DM PKM. [2011] KEHC 3667 (KLR) | Child Maintenance | Esheria

DM PKM. [2011] KEHC 3667 (KLR)

Full Case Text

REPUBLIC OF KENYA

IN THE HIGH COURT OF KENYA

AT MALINDI

CIVIL APPEAL NO. 36 OF 2010

DM ...................................................................................................APPELLANT

VERSUS

PKM......................................................................................RESPONDENT

R U L I N G

The application dated 15th September 2010 is by way of Notice of Motion under Order LXI Rule 4 and Order L Rule 1 of the Civil Procedure Rules, section 1A and 1B Civil Procedure Act. It seeks that there be stay of execution in Malindi SPMCC No. 43 of 2009 PKM V DM pending hearing and determination of the appeal.

The grounds in support of this application are that:

(1)The suit in the lower court revolves around the rights of the child to have and enjoy the society of his father (if at all the child is his) and the rights of a father who is probably being unfairly denied rights to his society, justly or unjustly, depending on whether he is the father of the child or not.

(2)The respondent has all along led the appellant to believe that he is the father of the minor herein, fact that would have been feasible since the respondent and the appellant were a couple who were cohabiting at the time respondent declared herself to be pregnant with the appellant’s child.

(3)In the proceedings filed in the lower court, the respondent has now declared that appellant is not the father of the child but she has at the same time sought and obtained a direction that appellant makes a financial provision for the child in the sum of kshs. 30,000/- per month, pending hearing and determination of the suit.

(4)The appellant had in the past provided for the child in the belief that he was the father. The appellant is not married to the respondent and has not acquired parental responsibility over the minor.

(5)Since there is no adoption, custody or guardianship, or foster care placement order, or any other form of order vesting the appellant with parental responsibility, it would amount to an arbitrary deprivation of the appellant’s right to property and would subject him to servitude.

It is for this reason that he has preferred an appeal against the lower court’s decision.

His apprehension is that the money paid will simply be used by the respondent, and that in the event of a successful appeal, then she would not be in a position to repay, as she is already indebted to appellant in the sum of Kshs. 250,000/=.

6. Appellant is willing to pay the monthly sum ordered into an interest earning account to secure the sum for the benefit of whoever is favoured by the appeal.

The matter proceeded exparte as the respondent and her counsel did not attend court, although service was effected and respondent had not filed any response.
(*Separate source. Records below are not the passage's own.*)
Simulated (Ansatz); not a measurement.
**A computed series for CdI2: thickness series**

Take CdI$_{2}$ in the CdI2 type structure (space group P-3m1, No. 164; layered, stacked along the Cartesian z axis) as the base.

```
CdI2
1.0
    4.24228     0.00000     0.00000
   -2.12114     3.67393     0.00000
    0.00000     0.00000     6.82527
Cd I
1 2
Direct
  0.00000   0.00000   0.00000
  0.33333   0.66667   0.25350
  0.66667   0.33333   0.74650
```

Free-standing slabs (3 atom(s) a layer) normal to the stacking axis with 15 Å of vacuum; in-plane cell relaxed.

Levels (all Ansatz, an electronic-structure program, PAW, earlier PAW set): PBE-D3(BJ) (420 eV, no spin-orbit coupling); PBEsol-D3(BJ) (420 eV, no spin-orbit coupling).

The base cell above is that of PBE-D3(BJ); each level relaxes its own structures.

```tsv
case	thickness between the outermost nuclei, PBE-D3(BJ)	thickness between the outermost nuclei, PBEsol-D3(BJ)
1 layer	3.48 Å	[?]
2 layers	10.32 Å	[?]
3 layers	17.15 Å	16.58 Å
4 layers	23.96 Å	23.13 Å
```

Mr. ole Kina submitted that although under Article 53(1) (e) of the Constitution, every child has the right to parental care and provision, whether the mother and father are married or not – that duty to maintain is imposed upon the parents of the child. The respondent told the lower court that the appellant is NOT the father of the child and appellant is not prepared to maintain one who is not his offspring.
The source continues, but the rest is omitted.